United States of America, Plaintiff-appellee, v. Wayne Gilbert Marvel, Defendant-appellant.no. 73-3293 Summary Calendar.**rule 18, 5th Cir.; See Isbell Enterprises, Inc. v. Citizens Casualty Co. of New York et al., 5th Cir., 1970,431 F.2d 409, Parti, 493 F.2d 15 (5th Cir. 1974)Annotate this Case
Lester L. McIntyre, Mobile, Ala. (Court-appointed), for defendant-appellant.
Charles S. White-Spunner, U.S. Atty., Irwin W. Coleman, Asst. U.S. Atty., Mobile, Ala., for plaintiff-appellee.
Before COLEMAN, DYER and RONEY, Circuit Judges.
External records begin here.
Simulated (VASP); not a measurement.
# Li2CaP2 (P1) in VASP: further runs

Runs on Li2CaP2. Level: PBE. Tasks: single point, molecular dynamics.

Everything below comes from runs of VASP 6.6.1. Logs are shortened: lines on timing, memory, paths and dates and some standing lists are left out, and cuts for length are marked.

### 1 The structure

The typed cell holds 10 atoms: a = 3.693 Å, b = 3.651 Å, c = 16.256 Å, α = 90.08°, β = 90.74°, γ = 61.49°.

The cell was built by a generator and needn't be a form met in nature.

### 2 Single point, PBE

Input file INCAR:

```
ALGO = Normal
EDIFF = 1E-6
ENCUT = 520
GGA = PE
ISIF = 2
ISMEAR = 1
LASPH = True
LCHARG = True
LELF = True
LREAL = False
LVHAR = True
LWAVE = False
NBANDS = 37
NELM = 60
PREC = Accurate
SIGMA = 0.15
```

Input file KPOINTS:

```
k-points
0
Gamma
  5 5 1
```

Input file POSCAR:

Appellant was indicted for Dyer Act violations. Count One of the indictment charged interstate transportation of a stolen automobile in violation of 18 U.S.C.A. 2312. Count Two alleged receiving and concealing the same vehicle in violation of 18 U.S.C.A. 2313. Appellant was convicted on both counts by a jury. His appeal raises four issues.
( 1) Appellant contends that the District Court erred in conducting an in camera hearing on the voluntariness of his confession after he had withdrawn his motion to suppress. He contends that withdrawal of his motion removed any issue of voluntariness from the case, rendering the district judge powerless under 18 U.S.C.A. 3501(a) to hold an in camera hearing. Withdrawal of the motion did not per se eliminate the question. Although appellant was willing to stipulate that the statement was freely given after proper Miranda warnings, he claimed, at various times, to have been ill, to have felt the futility of convincing F.B.I. agents of his innocence, and to have been threatened by a city policeman with a greater sentence on state charges if the F.B.I. declined to pursue the case. Under the circumstances, the district judge did not abuse his discretion in holding an in camera hearing, even though this did result in the Government's learning something of appellant's planned defense at the suppression hearing.
( 2) Appellant argues that the District Court committed plain error in failing to clearly instruct the jury as to the weight to be given to the confession as required by 18 U.S.C.A. 3501(a). The statute, however, does not specify any particular wording to be used. The Court charged the jury on its responsibility to judge the credibility of witnesses and to weigh their testimony and the testimony of the defendant, who had taken the stand and had testified on the material in the confession. And the Court charged:
You are likewise instructed that evidence of admissions on the part of the defendant, if any, ought to be received by you with caution.
Appellant did not object to these portions of the charge. Error, if any, is not plain. See United States v. Williams, 484 F.2d 176, 178 (8th Cir.), cert. denied, 414 U.S. 1070, 94 S. Ct. 581, 38 L. Ed. 2d 475 (1973).
( 3) Appellant contends his conviction and sentence for violation of both 18 U.S.C.A. 2312 and 2313 constitute multiple punishment for a single act in violation of the constitutional ban on cruel and unusual punishment. This Circuit has already decided this issue against appellant. United States v. Stone, 411 F.2d 597 (5th Cir. 1969), Strother v. United States, 387 F.2d 385 (5th Cir. 1967), cert. denied, 391 U.S. 971, 88 S. Ct. 2038, 20 L. Ed. 2d 886 (1968).
( 4) Appellant alleges error in the District Court's failure to instruct the jury on the meaning of 'concealing' in Count Two. The Court did charge that appellant could be convicted if the jury found that he 'received,' that he 'concealed,' or that he 'received and concealed.' The Court defined receiving.' The jury sent a communication to the trial judge stating:
Count two, we feel Mr. Marvel did receive but we have no evidence he concealed the automobile. Could we have a better explanation on this, please?
The Court then repeated the essence of its earlier instruction, but attempted to clarify its use of 'conjunctive' and 'disjunctive,' fearing that these terms had confused the jury. Appellant did not request an instruction on 'concealing' and did not object to either of the Court's oral charges. In the circumstances of this case, the District Court's failure to define 'concealing' does not rise to the level of plain error.